The elegantly graphical reports, as much design projects as they are data compilations, are posted online by Mr. Felton. He also creates hard-copy limited editions, available free of charge. They have become so popular that he recently launched a Web site with his friend Ryan Case called Daytum, which helps fellow chroniclers track the details of their own experiences.

The culture of sharing information online has shifted in recent years, from a focus on blog ramblings to the ubiquitous micro-movements of posters' daily lives. Microblogging sites like Twitter have become commonplace. President-elect Barack Obama, for example, had his own Twitter account and used it to keep his supporters up to date on his campaign's daily comings and goings. (It's been silent since the election.) Facebook's News Feed feature initially drew criticism from members because it offered a running log of users' minute postings and updates, but has since became a core part of the Web site's community. Some sites collect data automatically for their users. Last.fm keeps a record of all of the songs users have listened to, and Netflix keeps track of members' movie-watching habits.

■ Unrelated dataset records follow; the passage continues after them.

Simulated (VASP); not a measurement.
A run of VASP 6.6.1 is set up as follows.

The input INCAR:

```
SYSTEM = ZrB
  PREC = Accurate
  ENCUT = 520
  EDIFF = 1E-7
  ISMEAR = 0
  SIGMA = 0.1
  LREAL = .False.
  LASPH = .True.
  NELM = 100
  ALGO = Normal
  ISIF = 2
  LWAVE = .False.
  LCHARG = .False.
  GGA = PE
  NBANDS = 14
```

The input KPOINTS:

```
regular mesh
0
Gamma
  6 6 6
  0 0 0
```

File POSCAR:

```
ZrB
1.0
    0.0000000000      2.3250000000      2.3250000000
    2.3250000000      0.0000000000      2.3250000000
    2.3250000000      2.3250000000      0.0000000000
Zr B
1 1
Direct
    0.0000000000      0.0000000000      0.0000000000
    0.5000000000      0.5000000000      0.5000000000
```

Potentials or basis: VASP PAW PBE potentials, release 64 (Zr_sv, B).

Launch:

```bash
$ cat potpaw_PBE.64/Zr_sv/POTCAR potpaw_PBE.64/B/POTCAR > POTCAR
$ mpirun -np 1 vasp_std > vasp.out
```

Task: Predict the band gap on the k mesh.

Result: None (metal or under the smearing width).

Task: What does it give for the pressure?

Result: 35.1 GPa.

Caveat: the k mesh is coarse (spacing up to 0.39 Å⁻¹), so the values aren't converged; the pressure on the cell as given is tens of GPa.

"It's a natural progression from people sharing things like movies, photos and videos," says Dennis Crowley, founder of Dodgeball, an early social-networking service for mobile phones which was sold to Google in 2005. "What's left to share? Basic data."

Yannick Assogba, a graduate student at MIT's Media Lab, created a site called Mycrocosm to help users compile and share the "minutiae of daily life" in the form of multicolored bar charts and pie charts. Mr. Assogba, for example, tracks his ping-pong winning streaks and what days he spends the most money. Created in August, Mycrocosm now has 1,300 registered users. "We're living in an era of data," Mr. Assogba says.

Today's info-chroniclers are just the latest in a long history of diarists and scientists who kept notes by hand. Nineteenth-century English inventor and statistician Francis Galton, who introduced statistical concepts such as regression to the mean, was an obsessive counter who created the first weather map and carried a homemade object called a "registrator" to, among other things, measure people's yawns and fidgets during his talks. (Mr. Galton's preoccupation with data, specifically with human hereditary traits, also yielded an unsavory by-product -- eugenics.)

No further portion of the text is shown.